Promote Tuition Assistance to Close Skills Gap

shutterstock_56919706The looming skills gap has created a sense of urgency among businesses. A lack of qualified employees will equate to lower productivity, slower growth and development and low profitability. These conditions will affect the ability of businesses to compete at all levels from local to global and impact the economy.

Taking positive steps to help fill the skills gap gives business control over their future in terms of talent, growth and profitability. One way to take positive steps is to promote tuition assistance plans. For every dollar that businesses invest in their employees, there is a positive return. Higher achieving employees can eliminate skills gaps. Individuals with higher education levels contribute to the regional economies at a higher level. Higher wages and salaries result in higher tax contributions to local and state governments.

Tuition assistance programs often are an underutilized benefit at companies. The 2015 Educational Assistance Benefit Survey showed that 83 percent of the responding organizations offer educational assistance to their employees. Yet the numbers of employees using the programs are quite low.
• In 10.3% of businesses less than 1% use the benefit
• In 20.6% of businesses 1-2% of employees use their program
• In 22.3% of businesses 3-5% of employees use their program
• In 4.6 % of businesses 21-25% of employees use their program
• In 5.3% of businesses more than 25% of employees use their program
In addition to these utilization rates, 12.4% of businesses are not sure how many employees use their program.

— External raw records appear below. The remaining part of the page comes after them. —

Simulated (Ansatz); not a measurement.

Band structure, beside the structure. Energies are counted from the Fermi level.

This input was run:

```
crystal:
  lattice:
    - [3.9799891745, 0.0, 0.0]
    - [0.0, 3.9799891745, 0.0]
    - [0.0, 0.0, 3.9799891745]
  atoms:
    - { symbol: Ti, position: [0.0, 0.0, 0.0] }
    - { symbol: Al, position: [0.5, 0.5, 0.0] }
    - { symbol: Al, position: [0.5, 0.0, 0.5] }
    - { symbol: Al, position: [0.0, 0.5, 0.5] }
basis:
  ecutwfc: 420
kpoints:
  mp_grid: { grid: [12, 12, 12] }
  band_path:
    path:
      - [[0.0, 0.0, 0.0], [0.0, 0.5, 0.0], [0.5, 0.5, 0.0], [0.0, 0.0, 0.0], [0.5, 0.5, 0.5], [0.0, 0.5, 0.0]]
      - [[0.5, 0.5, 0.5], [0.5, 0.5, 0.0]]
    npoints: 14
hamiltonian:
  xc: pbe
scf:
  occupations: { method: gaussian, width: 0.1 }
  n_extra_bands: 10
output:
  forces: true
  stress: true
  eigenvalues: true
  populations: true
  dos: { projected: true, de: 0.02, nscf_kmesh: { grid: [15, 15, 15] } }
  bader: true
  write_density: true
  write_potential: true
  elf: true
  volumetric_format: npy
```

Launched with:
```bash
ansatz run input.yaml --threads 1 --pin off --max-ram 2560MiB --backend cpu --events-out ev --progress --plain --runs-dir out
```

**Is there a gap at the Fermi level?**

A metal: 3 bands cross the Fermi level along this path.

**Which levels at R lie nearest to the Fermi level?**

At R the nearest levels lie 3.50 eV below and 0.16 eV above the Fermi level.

There isn’t necessarily a causal relationship between company promotion of TAP and employee utilization, but there does seem to be a correlation. The majority of businesses don’t demonstrate an active interest, or place emphasis on tuition benefits. The benefit survey shows that 63-66 percent of organizations use employee handbooks, orientations or their organization website and intranet to promote tuition assistance. Employees receive information, but not necessarily encouragement to use the benefit. Another 4.3 percent of businesses have no communication about their program.

Employers can take several actions to promote tuition assistance plans to their employees.

First, define career paths for employees. The lack of qualified employees is a concern for businesses, yet more than half of employees say that their current job is an obstacle for continuing their education. When employers define career paths and show advancement opportunities, then current jobs become a step along the path. According to the Pearson report Sharpening their skills for the workplace, 43% of certificate students and 32% of degree seeking students hope to advance in their current job as a result of advancing their education.

Second, relate business goals and skills gaps to career paths and tuition assistance. Adult learners are an important component of filling skills gaps. There are not enough 18-21 year olds earning degrees and entering the marketplace to fill the demand for jobs. The nontraditional student, the adults who are in the workplace, will be key to filling these jobs. And these people are ready: 72 percent of adult workers in the Pearson report believe they will need additional education in the next five years, to keep up with advancements in their field. Sixty-eight percent of the employees are likely to enroll in a higher education program in the next five years. Helping employees who personally recognize the need to increase their education and relate this to clear business goals will help promote tuition assistance utilization.

Third, promote tuition assistance from the top down. Business leaders who are involved in promoting TAP programs and make education important will create a culture of learning. Including counseling to help employees find the most effective way to complete or further their educations will promote tuition assistance programs. The Pearson study shows that only 14 percent of adult students receive information from career counselor and an addition 14 percent receive information from their employer or human resources. Business leaders can build on defining career paths and relating business goals to career path by encouraging employees to further their education. Ideas and values that come from top leaders define a business culture. That is where a culture that values and promotes education begins.